Christina Ricci Details The Eye-Opening Conversation She Had With Johnny Depp As A Child

Christina Ricci and Johnny Depp have been in each other's lives for more than three decades now. As actors, Ricci and Depp collaborated on several occasions, with the first hailing all the way back to 1998 when they worked together on Terry Gilliam's "Fear and Loathing in Las Vegas." Shot in 1997, then-17-year-old Ricci had only a small part, but reconnected with Depp just a year later to film Tim Burton's gothic horror "Sleepy Hollow."

This time around, Ricci shared the lead with Depp, allowing the actors to deepen their bond. Shortly after, Ricci landed her third feature with Depp. Sally Potter's "The Man Who Cried" also marked the first time the old friends had to engage in love scenes, an experienced she described as "weird" during a 2012 appearance at "The Jonathan Ross Show" (via Metro).

Actors are trained to put their personal lives aside when it comes to developing chemistry on-screen. But Ricci had a pretty good reason to feel awkward about getting intimate with Depp. Ricci was just 9 years old when she first met the star, who was then in his mid-20s, Depp told The Guardian. While the two first worked together in 1997, they'd met on the set of Ricci's very first project "Mermaids," the 1990 comedy-drama featuring Cher and Winona Ryder. As Ryder was Depp's girlfriend at the time, he would pop up often to visit her on location. During that time, Ricci learned a meaningful lesson from Depp. 

Johnny Depp explained homosexuality to Christina Ricci

Child stars are surrounded mainly by adults. As such, they're often exposed to adult issues they may not fully understand. That happened to Christina Ricci when she was filming "Mermaids" in 1989. "There was something going on on set and someone was not being nice to someone else," she said on SiriusXM's "Radio Andy" on August 4. The problem appeared to involve discrimination against someone's sexual identity, something Ricci couldn't possibly begin to comprehend. "They were like, 'Oh, he might be homophobic,'" she detailed.
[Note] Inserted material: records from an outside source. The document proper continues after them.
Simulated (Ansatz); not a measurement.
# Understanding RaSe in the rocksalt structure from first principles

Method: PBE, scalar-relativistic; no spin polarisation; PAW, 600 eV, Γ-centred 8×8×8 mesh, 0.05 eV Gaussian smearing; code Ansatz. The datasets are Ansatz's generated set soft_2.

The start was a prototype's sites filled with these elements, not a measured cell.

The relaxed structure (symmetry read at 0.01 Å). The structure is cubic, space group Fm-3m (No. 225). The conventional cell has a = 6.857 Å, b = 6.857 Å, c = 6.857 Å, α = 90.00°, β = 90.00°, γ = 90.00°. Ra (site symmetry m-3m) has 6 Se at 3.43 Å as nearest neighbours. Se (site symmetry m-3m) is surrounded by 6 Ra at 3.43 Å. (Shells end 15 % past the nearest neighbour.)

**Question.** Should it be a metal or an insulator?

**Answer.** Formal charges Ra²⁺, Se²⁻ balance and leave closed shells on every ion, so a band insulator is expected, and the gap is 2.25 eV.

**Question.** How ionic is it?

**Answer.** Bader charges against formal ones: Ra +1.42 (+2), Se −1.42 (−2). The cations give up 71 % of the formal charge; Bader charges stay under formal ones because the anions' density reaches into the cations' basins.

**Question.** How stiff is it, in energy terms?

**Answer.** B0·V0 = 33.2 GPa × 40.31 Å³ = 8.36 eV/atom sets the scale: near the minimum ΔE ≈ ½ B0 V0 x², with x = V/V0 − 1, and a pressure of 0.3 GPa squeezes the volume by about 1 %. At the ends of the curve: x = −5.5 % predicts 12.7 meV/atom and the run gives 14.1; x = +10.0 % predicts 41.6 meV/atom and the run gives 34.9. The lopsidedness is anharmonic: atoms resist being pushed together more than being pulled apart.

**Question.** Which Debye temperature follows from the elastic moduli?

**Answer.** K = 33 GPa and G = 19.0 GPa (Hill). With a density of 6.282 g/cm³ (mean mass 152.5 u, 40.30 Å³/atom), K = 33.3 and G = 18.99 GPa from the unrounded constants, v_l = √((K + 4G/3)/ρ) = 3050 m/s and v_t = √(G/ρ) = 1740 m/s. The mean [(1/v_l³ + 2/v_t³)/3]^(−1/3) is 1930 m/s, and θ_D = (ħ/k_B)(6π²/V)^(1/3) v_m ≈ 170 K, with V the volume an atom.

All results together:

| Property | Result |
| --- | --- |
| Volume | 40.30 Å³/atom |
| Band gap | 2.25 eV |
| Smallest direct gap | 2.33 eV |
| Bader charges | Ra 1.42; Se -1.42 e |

But she wanted to understand what was going on. So Ricci, who was in Winona Ryder's trailer, asked her co-star to explain what homophobia and homosexuality meant. Ryder became immediately flustered. "She was like, 'I don't know how...' So she put me on the phone with Johnny [Depp]," Ricci said. Depp faced his mission head-on. Using small words, Depp explained what it means to be gay to young Ricci. "He was like, 'It's when a man wants to have sex with a man. And when a woman wants to have sex with a woman' and I was like, 'Ah, okay,'" Ricci said.

Given their history, it is unsurprising Ricci and Depp felt uncomfortable establishing a relationship outside of their fraternal bond. "When you have to regard that person you met at the age of nine as a love interest it's a little unsettling," he told The Guardian in 2000, addressing criticisms that they'd lacked chemistry in "Sleepy Hollow."